Stephone E. Gillen, Wood Herron & Evans LLP
You've already done a lot of work: creating your requirements definition, identifying and qualifying prospective vendors, evaluating their proposals, selecting a winner and doing your due diligence, negotiating refinements to their proposal. But before you sign the vendor's form agreement, be sure and measure it against this list of common shortcomings that can, if not corrected, leave your expectations unfulfilled.
What are you really getting?
Contemporary software applications are complex, and ever evolving. You want to be sure that the license accurately specifies: which applications you are getting; whether it will run in your existing environment and if not, who pays for required improvements; whether you are getting the software in executable form only or whether you are also getting source code; and what sort of documentation will be provided.

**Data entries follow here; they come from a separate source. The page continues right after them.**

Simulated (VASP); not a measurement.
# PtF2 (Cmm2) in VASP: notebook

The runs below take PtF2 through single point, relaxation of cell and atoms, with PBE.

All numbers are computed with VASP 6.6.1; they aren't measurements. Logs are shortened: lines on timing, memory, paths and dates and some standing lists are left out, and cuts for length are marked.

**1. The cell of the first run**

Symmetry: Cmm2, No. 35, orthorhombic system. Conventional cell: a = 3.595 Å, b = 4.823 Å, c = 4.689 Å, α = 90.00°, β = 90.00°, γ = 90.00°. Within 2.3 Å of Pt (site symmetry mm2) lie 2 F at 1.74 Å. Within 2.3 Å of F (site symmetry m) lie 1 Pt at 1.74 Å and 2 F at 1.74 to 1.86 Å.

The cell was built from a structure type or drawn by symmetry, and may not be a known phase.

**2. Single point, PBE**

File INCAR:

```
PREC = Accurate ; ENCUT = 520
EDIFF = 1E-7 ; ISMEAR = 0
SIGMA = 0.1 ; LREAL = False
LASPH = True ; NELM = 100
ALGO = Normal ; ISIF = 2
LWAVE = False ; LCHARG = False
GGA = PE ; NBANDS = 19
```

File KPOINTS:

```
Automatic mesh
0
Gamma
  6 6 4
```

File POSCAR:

It's undoubtedly correct to say that if you don't get this right, nothing else will matter. But as a practical matter, it is unlikely that you as a business person will be able to provide the details. Much of this will take the form of schedules and exhibits to the agreement (requirements document, RFP and response, published documentation, proposal, etc.). Your task is to ask the right questions of the right people to be certain that both you and the vendor have a common understanding and that the details have been adequately memorialized in the agreement.
And as complex as all of this sounds, understanding the scope of your ownership rights or licenses can be even more bewildering.
Using your software in ways not permitted by your license will almost certainly constitute a material breach of your license agreement (probably voiding your warranties and in some cases triggering an automatic termination of your license). Moreover, such activity may well constitute an infringement of the vendor's copyrights in the software.
What will it really do?
If you've made your purchase decision based on the performance representations made in the vendor's sales literature or made by the vendor's sales agents, you may be in for a disappointment. Make sure that you understand exactly what the license agreement says about what the software will do and that, if the license references user documentation in this regard, that you look to see what that documentation says about functions, features, and performance (including meaningful, measurable response time parameters) and do not simply rely on what you have been told. If you have spent the time and effort to work up an RFP and negotiate a proposal in response, be sure that the contract includes an affirmative obligation on the part of the vendor to deliver a system that complies with that documentation.
What will it really cost?
Is the license offered for a one-time fee or must it be periodically renewed? In either case, the license fee may be only a part of the cost of acquiring a new application. Will some customization be required? Will existing databases have to be converted? Are there separate support and maintenance costs? Are increases subject to some sort of limit or notice requirement? Don't overlook these additional costs as they may outstrip the initial license fees.
What happens if you have a problem?
Try as you might to diligently check out the vendor and the product, and as careful as you might be in reviewing the license agreement, contemporary software applications are complex and error free operation should never be assumed. Assume that, having completed your implementation and having switched over to your new system, you will experience an error, failure, or disruption at the most inopportune moment -- satisfy yourself that, under those circumstances, the remedies laid out in the agreement would be sufficient to allow you to sleep at night and that's just what you will be able to do.
- Is there a monetary remedy in the event the vendor can't make it work?
- Do you have to surrender the system in order to get access to the monetary remedy? Are you allowed to retain the system for long enough to make an orderly transition to a substitute?
- Does the contract include a limitation on the vendor's liability -- to a refund of license fees only (common)? Or do you get back all sums paid? What about reimbursement for data and file conversion costs?
- Is a copy of the source code in escrow? Will it be current? Will it be useable by you?
- If failure would be catastrophic, do you need to consider insuring against this risk?